Goodness-of-Fit Test¶

Overview¶

The Goodness-of-Fit Test is a statistical procedure used to evaluate the degree to which an observed frequency distribution matches an expected distribution, usually for discrete or categorical data. This test assesses whether the observed frequencies of events across different categories align with the expected frequencies predicted by a specific theoretical model or hypothesis. By comparing observed and expected counts, the test determines if any significant differences exist, which might suggest that the observed data does not fit the expected pattern.

The most widely used Goodness-of-Fit Test is the Chi-Square Goodness-of-Fit Test, which is particularly effective for categorical data. This test calculates the difference between observed and expected frequencies across categories and uses this information to evaluate the likelihood that any observed variation is due to random chance rather than a deviation from the expected distribution.

Example Scenario¶

Suppose a company claims that its market share across three age groups—18-25, 26-40, and 41+—is evenly distributed, with one-third of its customers falling into each age category. To verify this claim, a researcher randomly surveys 300 customers and records their age groups. The Goodness-of-Fit Test can be used to determine if the observed distribution of customers across these age groups significantly differs from the company's claimed distribution, or if the actual customer age distribution fits the company's stated proportions.

Hypotheses¶

Null Hypothesis (\(H_0\)): The observed data follows the expected distribution.
Alternative Hypothesis (\(H_A\)): The observed data does not follow the expected distribution.

Frequency Table¶

In a Goodness-of-Fit Test, we use a frequency table that shows:

Categories or Groups: The different categories for a single variable (e.g., age groups, product preferences, etc.).
Observed Frequencies: The actual counts observed in each category from the sample data.
Expected Frequencies: The counts expected in each category based on a hypothesized distribution (often given as a proportion or percentage for each category).
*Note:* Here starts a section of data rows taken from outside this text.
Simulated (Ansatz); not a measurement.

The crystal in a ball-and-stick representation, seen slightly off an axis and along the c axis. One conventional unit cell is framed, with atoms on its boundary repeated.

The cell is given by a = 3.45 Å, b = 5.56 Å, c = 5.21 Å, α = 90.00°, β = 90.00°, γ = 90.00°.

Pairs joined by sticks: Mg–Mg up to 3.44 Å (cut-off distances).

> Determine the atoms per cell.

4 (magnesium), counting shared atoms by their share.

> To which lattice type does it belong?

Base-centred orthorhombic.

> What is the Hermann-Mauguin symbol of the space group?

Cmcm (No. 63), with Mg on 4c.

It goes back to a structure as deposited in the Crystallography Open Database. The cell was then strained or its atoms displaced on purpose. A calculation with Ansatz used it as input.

For example, if we are testing whether customer age distribution fits a company's claim that customers are evenly distributed across three age groups (18-25, 26-40, and 41+), the frequency table might look like this:

Age Group	Observed Frequency	Expected Frequency
18-25	90	100
26-40	120	100
41+	90	100

The Goodness-of-Fit Test compares the observed frequencies to the expected frequencies to see if there is a significant difference, indicating a possible deviation from the claimed distribution.

Expected Frequencies¶

The expected frequencies are the theoretical counts we would expect in each category if the null hypothesis were true.

Uniform Distribution¶

If we expect the counts to be evenly distributed across all categories, then each category's expected frequency is simply:

\[ E_i = \frac{\text{Total Sample Size}}{\text{Number of Categories}} \]

where \(E_i\) is the expected frequency for each category.

For example, if we have 300 customers distributed equally across three age groups, each age group's expected frequency would be:

\[ E_i = \frac{300}{3} = 100 \]

Proportional Distribution¶

Often, the expected distribution is not uniform but rather follows specific proportions. In this case, the expected frequency for each category is calculated by:

\[ E_i = p_i \times \text{Total Sample Size} \]

where \(p_i\) is the expected proportion for category \(i\).

For instance, if a company believes 40% of its customers are aged 18-25, 30% are aged 26-40, and 30% are aged 41+, the expected frequencies for a sample of 300 customers would be:

Age 18-25: \(E = 0.4 \times 300 = 120\)
Age 26-40: \(E = 0.3 \times 300 = 90\)
Age 41+: \(E = 0.3 \times 300 = 90\)

Test Statistic¶

The test statistic for the Chi-Square Goodness-of-Fit Test is calculated using the formula

\[ \chi^2 = \sum_{i=1}^k \frac{(O_i - E_i)^2}{E_i} \]

where:

\(O_i\) = Observed frequency in category \(i\)
\(E_i\) = Expected frequency in category \(i\)

Degrees of Freedom¶

The degrees of freedom (\(\text{df}\)) for the Chi-Square Goodness-of-Fit Test is calculated as

\[ \text{df} = k - 1 \]

where \(k\) is the number of categories.

Critical Region¶

\[ \begin{array}{lll} \text{Null} & \text{The observed data follows the expected distribution} \\ & \text{Observed frequencies are close to expected frequencies} \\ & O_{i} \approx E_{i} \quad \Rightarrow \quad \text{statistic} \approx 0 \\ \\ \text{Alternative} & \text{The observed data does not follow the expected distribution} \\ & \text{Observed frequencies are quite different from expected frequencies} \\ & O_{i} \not\approx E_{i} \quad \Rightarrow \quad \text{statistic} \approx \text{large positive number} \end{array} \]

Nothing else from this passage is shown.